Expanding: $L = \mathbf{w}^\top \mathbf{X}^\top \mathbf{X} \mathbf{w} - 2\mathbf{y}^\top \mathbf{X} \mathbf{w} + \mathbf{y}^\top \mathbf{y}$

Taking the gradient with respect to $\mathbf{w}$:

$$\nabla_\mathbf{w} L = 2\mathbf{X}^\top \mathbf{X} \mathbf{w} - 2\mathbf{X}^\top \mathbf{y}$$

Setting to zero: $\mathbf{X}^\top \mathbf{X} \mathbf{w}^* = \mathbf{X}^\top \mathbf{y}$ — the normal equations.

The solution $\mathbf{w}^* = (\mathbf{X}^\top \mathbf{X})^{-1} \mathbf{X}^\top \mathbf{y}$ is the pseudoinverse projection. The condition number of $\mathbf{X}^\top \mathbf{X}$ determines numerical stability — and this is why regularization (adding $\lambda \mathbf{I}$) helps.

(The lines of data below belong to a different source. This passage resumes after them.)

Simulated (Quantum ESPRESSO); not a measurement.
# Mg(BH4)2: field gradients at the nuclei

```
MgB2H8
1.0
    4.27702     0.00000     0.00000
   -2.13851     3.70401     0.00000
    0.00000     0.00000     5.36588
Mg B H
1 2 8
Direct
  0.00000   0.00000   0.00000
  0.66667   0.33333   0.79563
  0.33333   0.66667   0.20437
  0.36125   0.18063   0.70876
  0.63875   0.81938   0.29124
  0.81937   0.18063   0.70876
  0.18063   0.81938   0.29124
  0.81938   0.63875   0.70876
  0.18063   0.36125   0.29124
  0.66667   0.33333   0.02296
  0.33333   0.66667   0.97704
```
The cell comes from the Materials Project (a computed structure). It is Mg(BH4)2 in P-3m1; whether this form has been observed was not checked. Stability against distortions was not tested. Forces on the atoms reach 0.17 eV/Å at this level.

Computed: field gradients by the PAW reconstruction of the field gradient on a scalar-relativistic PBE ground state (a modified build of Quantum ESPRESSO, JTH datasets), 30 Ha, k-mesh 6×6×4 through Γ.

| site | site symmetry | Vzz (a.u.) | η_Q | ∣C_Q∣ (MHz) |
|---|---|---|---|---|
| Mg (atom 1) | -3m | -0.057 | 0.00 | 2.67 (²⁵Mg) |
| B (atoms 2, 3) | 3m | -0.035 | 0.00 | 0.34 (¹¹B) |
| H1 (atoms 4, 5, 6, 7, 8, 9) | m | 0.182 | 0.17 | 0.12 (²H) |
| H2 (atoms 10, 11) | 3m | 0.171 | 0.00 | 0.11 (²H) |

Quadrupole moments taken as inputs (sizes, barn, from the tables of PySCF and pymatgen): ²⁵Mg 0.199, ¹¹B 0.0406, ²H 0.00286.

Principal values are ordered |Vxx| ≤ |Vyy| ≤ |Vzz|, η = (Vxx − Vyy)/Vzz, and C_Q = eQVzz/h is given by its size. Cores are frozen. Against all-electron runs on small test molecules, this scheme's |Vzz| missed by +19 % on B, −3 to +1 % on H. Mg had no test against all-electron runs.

def ols_gradient(X: np.ndarray, y: np.ndarray, w: np.ndarray) -> np.ndarray:
    """Compute the gradient of the OLS loss.

    L(w) = ||Xw - y||^2
    ∇L = 2 X^T (Xw - y)

    Args:
        X: Data matrix (n, d).
        y: Target vector (n,).
        w: Weight vector (d,).

    Returns:
        Gradient vector (d,).
    """
    residual = X @ w - y
    return 2 * X.T @ residual

# Verify: gradient is zero at the OLS solution
rng = np.random.default_rng(42)
X = rng.standard_normal((100, 5))
y = X @ np.array([1.0, 2.0, 3.0, -1.0, 0.5]) + 0.1 * rng.standard_normal(100)

# Closed-form solution
w_star = np.linalg.solve(X.T @ X, X.T @ y)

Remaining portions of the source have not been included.